I'm currently adapting his play into what I am anticipating to be my next short film. I'm very pleased that Doug has graciously let me have such freedom with his script, and working with him has given me a lot of happiness. I'm writing it in the style of how I imagine a Russian propaganda film for children would look. The project is very much in its infancy, so I don't want to get into any of its details. But, like I said, so far the time I have spent on the project has given me a considerable amount of joy. If you've noticed a decline in posts recently, it is surely this script's fault.



*with Sean Naman.

The Star Spangled Banner


I babysat a French baby yesterday morning, and she and I had the best time. Her mom, Ludmilla, left us at around ten in the morning, set to return at one. We wasted no time to start partying. The baby, a curly-haired, three-year-old girl, and I went straight away into an intense game of cow and dog where she played a cow and I played a dog (or, "un petit chien," as she'd say it). She and I chased each other around her bedroom on all fours; she "moo'd," and I "woof'd." This went on just the two of us for about fifteen minutes before we invited her stuffed animals to join in. Eventually my knees began to give, and I had to quickly think of a new game to play. Unfortunately for the baby, the game was called "combing the hair." It's a perfectly straightforward game, consisting mostly of me combing the baby's hair while she screamed at me and pretended to cry. Her mother had, incidentally, warned me this would undoubtedly happen, but that it was a daily necessity for the child to avoid developing something akin to dreadlocks.

(A quick note: The baby doesn't speak English in the same way I don't speak French.)

After testing the limits of our friendship with the hair combing, I thought the atmosphere needed to be lightened, so I put on the Beatles' Sgt. Pepper's Lonely Hearts Club Band. I helped the re-engergized baby put on some socks, some pants, a nice sweater, a hair scrunchy, and a coat, and by the time "She's Leaving Home" came on, we were closing the shutters to the windows, about to head outside. We smiled greatly.
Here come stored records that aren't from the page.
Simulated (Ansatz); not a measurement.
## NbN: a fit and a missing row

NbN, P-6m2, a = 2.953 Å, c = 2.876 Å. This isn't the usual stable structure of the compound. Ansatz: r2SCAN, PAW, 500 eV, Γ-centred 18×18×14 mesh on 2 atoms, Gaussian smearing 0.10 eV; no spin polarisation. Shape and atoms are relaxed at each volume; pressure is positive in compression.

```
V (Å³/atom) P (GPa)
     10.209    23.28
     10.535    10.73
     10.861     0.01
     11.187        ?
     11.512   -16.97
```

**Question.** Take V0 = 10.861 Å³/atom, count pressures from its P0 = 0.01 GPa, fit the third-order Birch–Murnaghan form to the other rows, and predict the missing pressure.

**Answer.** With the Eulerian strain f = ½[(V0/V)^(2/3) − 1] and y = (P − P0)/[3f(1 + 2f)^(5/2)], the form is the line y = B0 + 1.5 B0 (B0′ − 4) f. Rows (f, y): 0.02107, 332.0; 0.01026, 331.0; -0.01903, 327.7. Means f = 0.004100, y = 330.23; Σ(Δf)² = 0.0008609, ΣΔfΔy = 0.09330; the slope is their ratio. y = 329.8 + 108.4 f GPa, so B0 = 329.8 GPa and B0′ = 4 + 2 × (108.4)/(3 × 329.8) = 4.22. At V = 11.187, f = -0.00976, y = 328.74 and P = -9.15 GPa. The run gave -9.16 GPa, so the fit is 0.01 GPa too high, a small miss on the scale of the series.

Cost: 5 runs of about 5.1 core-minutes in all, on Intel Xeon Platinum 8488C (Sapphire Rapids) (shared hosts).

The sky was a pale blue wonder, and the baby sat high atop my shoulders as we strolled through the streets of Saint-Mande. She asked me to sing a song. I did my best to think of all the songs I knew all the way through, but the only one I could think of was Francis Scott Key's famed hit "The Star Spangled Banner," popularized in 1916 upon becoming the United States of America's national anthem. I had a baby on my shoulders, what else could I do but go for it? So, I did. Upon reaching the song's end, the small voice above my head cried, "Encore!" And I, of course, could not disappoint her. The passer-bys looked on with delightful mixed reactions of total befuddlement and striking curiosity, but always with a look that read, what a pair!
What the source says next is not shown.